Rational Irrationality

How apparently irrational or heuristic behavior in humans may actually reflect rational or adaptive decision strategies under conditions of uncertainty?

Utilizing Bayesian ideal-observer models, we have shown rational inference and decision-making naturally give rise to apparently sub-optimal behavior in a variety of classical psychology paradigms, including the widely observed tendency of humans to show apparently superstitious sequential effects in 2-alternative forced choice tasks (Yu & Cohen, 2009; Ma & Yu, 2015; Ryali & Yu, 2018), to allocate choice preferences using matching rather than maximizing (optimal) in active sensing (Yu & Huang, 2014), to exhibit grouping effects in visual crowding (Zhang, Song, & Yu, 2015), and to alter relative preferences for consumer products in the presence/absence of other options (Shenoy & Yu, 2013).

Kahneman and Tversky's Prospect Theory

The last of these phenomena contributed to Kahneman and Tversky’s Prospect Theory, which explains human decision-making behavior largely in terms of heuristics and biases; our work showed that there is no need to invoke an ad hoc euristic explanation, since such contextual effects are natural consequences of using the available options as a means of gaining information about the market environment.

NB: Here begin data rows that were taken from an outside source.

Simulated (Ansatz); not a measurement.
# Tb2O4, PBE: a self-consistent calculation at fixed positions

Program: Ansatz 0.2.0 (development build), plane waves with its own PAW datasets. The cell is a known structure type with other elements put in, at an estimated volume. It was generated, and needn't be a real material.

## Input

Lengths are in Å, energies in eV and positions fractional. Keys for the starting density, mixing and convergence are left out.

We have also found that humans are systematically devalue unchosen options and over-estimate environmental volatility, in the multi-armed bandit task, but the two suboptimalities together, along with a simplistic softmax decision policy, compensate for one another and result in near optimal performance (Guo & Yu, 2018), an insight that might also prove useful for guiding AI systems to efficiently negotiate exploration-exploitation tradeoffs.

Related Papers

  • Yu, A J & Cohen, J D (2009). Sequential effects: Superstition or rational behavior? Advances in Neural Information Processing Systems 21: 1873-1880.
  • Shenoy, P & Yu, A J (2013). A rational account of contextual effects in preference choice: What makes for a bargain? Proceedings of the Thirty-Fifth Annual Conference of the Cognitive Science Society.
  • Yu, A J & Huang, H (2014). Maximizing masquerading as matching: Statistical learning and decision-making in choice behavior. Decision, 1 (4): 275-287.
  • Zhang, S, Song, M, & Yu, A J (2015). Bayesian hierarchical model of local-global processing: Visual crowding as a case-study. Proceedings of the Cognitive Science Society Conference.
  • Ma, N & Yu, A J (2015). Statistical learning and adaptive decision-making underlie human response time variability in inhibitory control. Frontiers in Psychology, 6 (1046).
  • Ryali, C, Reddy, G, Yu, A J (2018). Demystifying excessively volatile human learning: A Bayesian persistent prior and a neural approximation. Advances in Neural Information Processing Systems. Cambridge, MA: MIT Press.
  • Guo, D, Yu, A J (2018). Why so gloomy? A Bayesian explanation of human pessimism bias in the multi-armed bandit task. Advances in Neural Information Processing Systems. Cambridge, MA: MIT Press.